Eagles of Death Metal dropped by two French festivals over Bataclan comments
Eagles of Death Metal have been dropped from two French music festivals, after their singer reiterated his suggestion that security at the Bataclan was complicit in the 2015 terror attacks.
Ninety people were killed at the venue last November when gunmen opened fire during the band's set.
Singer Jesse Hughes suggested in March that some security guards may have known in advance about the attacks.
Despite apologising, he repeated the statements in a US interview last week.
The Bataclan venue has previously condemned his earlier remarks as defamatory.
"There's no denying the terrorists were already inside, and they had to get in somehow," Hughes told Gavin McInnes in Taki's Magazine last week.
"During the shooting I went outside and the backstage door was propped open. How did that happen?"
Following publication of the interview, organisers of the Rock En Seine and Cabaret Vert festivals have dropped the band from their line-up, saying they are "in total disagreement with Jesse Hughes' recent allegations".
The Bataclan, having called the singer's earlier comments "grave and defamatory", called in March for speculation about the tragedy to be kept to a minimum.
"A judicial investigation is undergoing. We wish to let justice proceed serenely," they said in a statement.
"All the testimonies gathered to this day demonstrate the professionalism and courage of the security agents who were on the ground on 13 November. Hundreds of people were saved thanks to [their] intervention."
Hughes subsequently apologised and retracted his comments, saying they were "unfounded and baseless".
"I humbly beg forgiveness from the people of France, the staff and security of the Bataclan, my fans, family, friends and anyone else hurt or offended by the absurd accusations I made," he said of his initial comments. "They do not reflect opinions of my bandmates or anyone associated with Eagles of Death Metal. The shame is 100% mine."
'Leave of absence'
It is unclear why the musician has revisited his comments now, although McInnes, who co-founded Vice and is a frequent commentator on Fox, is known for being provocative.
Last year, the writer was asked to take an "indefinite leave of absence" from Rooster, an advertising company he set up, after publishing an article titled "Transphobia Is Perfectly Natural" on a website called Thought Catalog.
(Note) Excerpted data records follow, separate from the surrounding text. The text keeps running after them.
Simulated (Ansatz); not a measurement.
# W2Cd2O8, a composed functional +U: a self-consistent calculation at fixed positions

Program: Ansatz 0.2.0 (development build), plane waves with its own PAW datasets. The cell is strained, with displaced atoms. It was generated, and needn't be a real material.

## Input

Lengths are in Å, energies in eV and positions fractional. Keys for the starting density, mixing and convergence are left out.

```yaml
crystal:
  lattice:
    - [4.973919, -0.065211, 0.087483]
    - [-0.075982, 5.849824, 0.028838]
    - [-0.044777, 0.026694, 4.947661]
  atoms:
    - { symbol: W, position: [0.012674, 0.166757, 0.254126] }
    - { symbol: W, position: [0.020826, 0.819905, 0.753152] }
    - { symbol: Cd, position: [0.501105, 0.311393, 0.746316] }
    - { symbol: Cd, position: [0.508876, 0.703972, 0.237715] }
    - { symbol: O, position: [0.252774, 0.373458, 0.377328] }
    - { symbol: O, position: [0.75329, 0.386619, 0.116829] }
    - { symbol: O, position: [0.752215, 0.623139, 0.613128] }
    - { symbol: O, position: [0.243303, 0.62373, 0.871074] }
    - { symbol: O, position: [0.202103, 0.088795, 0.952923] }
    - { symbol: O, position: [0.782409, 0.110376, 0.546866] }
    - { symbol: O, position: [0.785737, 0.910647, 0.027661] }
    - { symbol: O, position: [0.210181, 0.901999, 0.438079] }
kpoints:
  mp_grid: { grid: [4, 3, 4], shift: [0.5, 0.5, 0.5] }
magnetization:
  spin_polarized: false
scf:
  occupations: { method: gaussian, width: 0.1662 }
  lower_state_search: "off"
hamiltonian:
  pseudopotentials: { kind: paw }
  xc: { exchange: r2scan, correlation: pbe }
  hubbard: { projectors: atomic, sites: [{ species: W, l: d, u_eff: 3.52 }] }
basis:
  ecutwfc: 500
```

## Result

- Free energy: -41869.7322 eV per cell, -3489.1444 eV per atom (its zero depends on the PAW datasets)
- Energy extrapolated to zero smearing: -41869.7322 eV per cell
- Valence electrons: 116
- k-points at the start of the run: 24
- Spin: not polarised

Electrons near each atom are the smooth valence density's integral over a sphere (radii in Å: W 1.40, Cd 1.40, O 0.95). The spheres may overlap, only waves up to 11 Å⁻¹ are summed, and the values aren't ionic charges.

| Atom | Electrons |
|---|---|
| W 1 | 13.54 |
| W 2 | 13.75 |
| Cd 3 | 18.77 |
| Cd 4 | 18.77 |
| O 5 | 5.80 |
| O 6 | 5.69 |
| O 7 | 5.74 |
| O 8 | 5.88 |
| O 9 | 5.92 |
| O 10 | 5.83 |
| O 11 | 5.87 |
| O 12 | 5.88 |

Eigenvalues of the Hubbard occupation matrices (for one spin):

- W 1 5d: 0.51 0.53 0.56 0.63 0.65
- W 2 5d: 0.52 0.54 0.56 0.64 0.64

Hughes has said he is suffering from post-traumatic stress disorder stemming from the Bataclan tragedy, which also took the life of the band's merchandise manager Nick Alexander.
An inquest into Alexander's death closed on Thursday, with Essex County Coroner Caroline Beasley-Murray ruling that he was unlawfully killed.
The court heard that Alexander's former girlfriend tried to save him after he had been shot in the stomach and abdomen.